June 10, 2016
Pastor Lyall Bethel speaking as the Vote No campaign held a press conference to discuss the referendum outcome.
THE Save Our Bahamas Committee - the group that successfully opposed Tuesday’s gender equality referendum - yesterday likened their efforts to the biblical story of David versus Goliath, contending that God used their small effort to divert the “global homosexual agenda”.
Speaking during what the group labelled a “victory” press conference, the committee publicly thanked God for directing its steps the last two months and the steps of the electorate in delivering a resounding “no” vote in the June 7 referendum.
Mario Moxey, senior pastor of Bahamas Harvest Church, characterised the success of the organisation’s campaign as an incredible victory for the people of the Bahamas.

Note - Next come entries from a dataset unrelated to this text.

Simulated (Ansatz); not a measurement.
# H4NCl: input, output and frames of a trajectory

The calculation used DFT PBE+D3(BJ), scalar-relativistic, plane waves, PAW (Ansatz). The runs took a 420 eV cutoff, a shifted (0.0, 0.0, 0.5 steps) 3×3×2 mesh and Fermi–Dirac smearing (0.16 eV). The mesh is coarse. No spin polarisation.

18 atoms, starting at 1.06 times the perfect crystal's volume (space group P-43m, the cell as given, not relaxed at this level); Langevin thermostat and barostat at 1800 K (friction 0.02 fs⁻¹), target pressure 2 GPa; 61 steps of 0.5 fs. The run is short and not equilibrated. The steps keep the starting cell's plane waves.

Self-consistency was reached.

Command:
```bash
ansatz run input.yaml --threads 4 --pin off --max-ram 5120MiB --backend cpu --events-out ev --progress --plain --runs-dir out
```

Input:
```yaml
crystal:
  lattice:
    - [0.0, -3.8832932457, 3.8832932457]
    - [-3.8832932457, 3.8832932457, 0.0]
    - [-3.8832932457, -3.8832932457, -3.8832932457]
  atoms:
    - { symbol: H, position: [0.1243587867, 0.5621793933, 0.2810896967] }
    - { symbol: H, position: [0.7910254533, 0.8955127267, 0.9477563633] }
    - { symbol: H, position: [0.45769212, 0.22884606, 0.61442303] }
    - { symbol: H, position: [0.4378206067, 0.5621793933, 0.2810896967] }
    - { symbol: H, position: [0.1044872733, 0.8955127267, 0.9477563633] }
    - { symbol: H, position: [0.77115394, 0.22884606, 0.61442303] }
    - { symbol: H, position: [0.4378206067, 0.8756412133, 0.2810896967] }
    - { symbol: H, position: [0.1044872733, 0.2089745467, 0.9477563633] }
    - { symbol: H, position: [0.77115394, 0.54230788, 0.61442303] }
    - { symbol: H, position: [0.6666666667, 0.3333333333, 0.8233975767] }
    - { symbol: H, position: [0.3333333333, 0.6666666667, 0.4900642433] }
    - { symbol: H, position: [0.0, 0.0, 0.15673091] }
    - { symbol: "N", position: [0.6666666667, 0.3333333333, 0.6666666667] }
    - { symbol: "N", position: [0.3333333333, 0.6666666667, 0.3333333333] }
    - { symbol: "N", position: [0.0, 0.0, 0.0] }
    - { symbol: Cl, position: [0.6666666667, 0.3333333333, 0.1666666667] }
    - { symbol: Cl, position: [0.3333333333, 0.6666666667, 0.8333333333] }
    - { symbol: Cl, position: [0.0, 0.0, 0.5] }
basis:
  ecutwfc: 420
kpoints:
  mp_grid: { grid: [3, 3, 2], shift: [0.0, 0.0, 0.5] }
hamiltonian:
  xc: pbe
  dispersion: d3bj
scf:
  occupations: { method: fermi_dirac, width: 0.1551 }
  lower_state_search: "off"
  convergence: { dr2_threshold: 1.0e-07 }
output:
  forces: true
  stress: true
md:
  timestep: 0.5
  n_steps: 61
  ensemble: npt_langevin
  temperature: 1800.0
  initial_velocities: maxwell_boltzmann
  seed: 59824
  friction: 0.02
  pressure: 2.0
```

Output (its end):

Pastor Moxey continued: “Just like the biblical story of David and Goliath, God used a slingshot to take down a giant. God used the little that we had to bring down the global homosexual agenda from advancing in our country.”
In mid-April, the group launched its vote “no” campaign on the premise that bill four would open the door to same-sex marriage. The pastors implored voters to reject the fourth bill and vote their conscience on the bills one, two and three.
However, the group’s stance on the referendum and some of the promotional material used to push for a “no” vote suggested the pastors wanted the electorate to reject all four questions on the ballot.
Responding to questions on the apparent change in the group’s overall message, Pastor Moxey maintained that the group’s message remained constant from start to finish.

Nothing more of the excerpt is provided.